Just a decade ago, going to a NASCAR race meant an hours’ long ordeal in traffic, idling amid the exhaust fumes of miles and miles of campers, pickup trucks and sedans. For stock-car racing fans, the price was well worth it to celebrate the distinctly American, high-octane thrill of side-by-side battles at 200 mph and the prospect of hair-raising crashes and photo finishes.
Race-day traffic jams today are minor backups. At Richmond Raceway in Virginia, grandstands that once held 112,000 have been slashed in half, and other tracks have aggressively downsized so broadcasts don’t show large swaths of vacant bleachers. Television ratings are on a decade-long downward trend; this year’s Daytona 500 was the lowest rated on record. And last November, Dale Earnhardt Jr., the sport’s 15-time most popular driver, followed superstars Jeff Gordon and Tony Stewart into retirement.
Now, the specter of a sale hangs over the sport. Not the sale of a single struggling racetrack or cash-strapped race team, but the sale of NASCAR itself.
It would have been unthinkable for an enterprise that just a decade ago was hailed as the country’s fastest growing sport — a sport that seemed poised to join the NFL, NBA and Major League Baseball in the major league ranks. But according to a Reuters business report last week, NASCAR’s owners are working with the investment bank Goldman Sachs to explore a potential sale of the privately held company.
NASCAR officials have declined to comment. But several well-placed insiders say they have little doubt the France family, which owns the sport, is testing the marketplace.
“I think (NASCAR CEO) Brian (France) would have come out with a big denial if it was not true, and he hasn’t denied it,” noted Felix Sabates, a longtime NASCAR team owner based in Charlotte, North Carolina.
However shocking, a sale of NASCAR may be inevitable. It may be overdue. And amid the sport’s precipitous decline, it may be the only way forward.

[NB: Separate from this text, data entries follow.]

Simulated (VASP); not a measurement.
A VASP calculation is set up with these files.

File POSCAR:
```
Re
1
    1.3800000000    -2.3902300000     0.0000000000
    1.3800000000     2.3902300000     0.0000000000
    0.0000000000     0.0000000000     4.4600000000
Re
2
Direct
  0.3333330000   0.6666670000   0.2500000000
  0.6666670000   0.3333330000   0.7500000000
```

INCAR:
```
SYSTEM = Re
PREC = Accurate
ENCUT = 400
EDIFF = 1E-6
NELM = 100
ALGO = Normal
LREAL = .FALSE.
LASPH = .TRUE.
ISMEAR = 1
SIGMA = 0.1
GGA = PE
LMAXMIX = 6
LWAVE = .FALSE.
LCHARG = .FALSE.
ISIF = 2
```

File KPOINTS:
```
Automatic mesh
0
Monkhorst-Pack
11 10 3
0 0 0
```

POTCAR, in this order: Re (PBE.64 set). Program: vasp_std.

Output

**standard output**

What separates NASCAR from major league stick-and-ball sports isn’t simply Goodyear tires and 850-horsepower engines. Despite the acronym that suggests a consortium of individual team owners that hires a commissioner to run it (akin to the NFL and NBA), the National Association for Stock Car Auto Racing is a family business owned entirely by the billionaire descendants of the late Bill France, who ruled it from 1948 on with an iron fist. His son Bill France Jr., regarded as a slightly more benevolent dictator, built NASCAR into a behemoth with the help of R.J. Reynolds Tobacco Company’s marketing wizardry in the 1970s, ’80s and ’90s. And the sport reveled in runaway growth and a coast-to-coast expansion under third-generation CEO and chairman Brian France, who took the reins in 2003.
But in business, dynastic wealth tends to have a life span illustrated by the Chinese proverb, “Wealth never survives three generations,” which has been borne out across cultures and over time. In the case of NASCAR, however, plenty of wealth will survive if its third-generation owners cash out.